The sequel is rarely as good as the original.
Jaws 2, for instance, was beset by problems from the off. Steven Spielberg said he had already directed “the definitive shark movie” and refused to take part – a replacement director, John Hancock, was then booted out, not before complaining that the mechanical shark provided by the props department couldn’t swim after 18 months of production. Even local residents in Martha’s Vineyard, where the town scenes were filmed, kicked off about the presence of camera crews. In short: bad idea, executed badly.
The movie’s slogan – just when you thought it was safe – could also apply to Brexit 2: The Northern Irish Protocol.
It will now be for the UK and the European Union to decide whether this year’s iteration is any less excruciating than the last.
There should – should – be a very simple and pragmatic solution to issues around the Northern Irish border, with peace on the island of Ireland and a far simpler trade in goods between Britain, Northern Ireland and Ireland the end result. It would involve good old fashioned fudges on both sides and politicians on all sides accepting that all sides getting 80 per cent of what they want is a fine conclusion.

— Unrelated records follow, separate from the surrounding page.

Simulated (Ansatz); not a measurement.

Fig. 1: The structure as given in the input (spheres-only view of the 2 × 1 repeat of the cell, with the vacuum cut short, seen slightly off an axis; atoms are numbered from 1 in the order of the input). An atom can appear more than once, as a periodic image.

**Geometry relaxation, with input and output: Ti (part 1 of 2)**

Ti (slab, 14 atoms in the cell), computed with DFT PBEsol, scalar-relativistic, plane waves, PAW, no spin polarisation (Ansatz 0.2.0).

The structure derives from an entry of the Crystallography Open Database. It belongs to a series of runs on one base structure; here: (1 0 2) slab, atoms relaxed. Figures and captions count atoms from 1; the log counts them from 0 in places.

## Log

Alas, that is unlikely to happen. Already the European Union is rounding on the UK’s proposals to bust open the withdrawal agreement, with the political weather in Westminster now favouring a battle between SW1 and Brussels. Northern Irish politicians, when anybody stops to listen, are arguing along party lines too. In short, it’s a mess, again.
Some in the City may be inclined to note the effort going into this very public row and contrast it with efforts to ensure that the financial services sector has some idea of what its future relationship with Europe might look like. This week has seen a raft of good news tales about the capital already, and yet clarity on what the future looks like comes there none. A question of priorities, perhaps.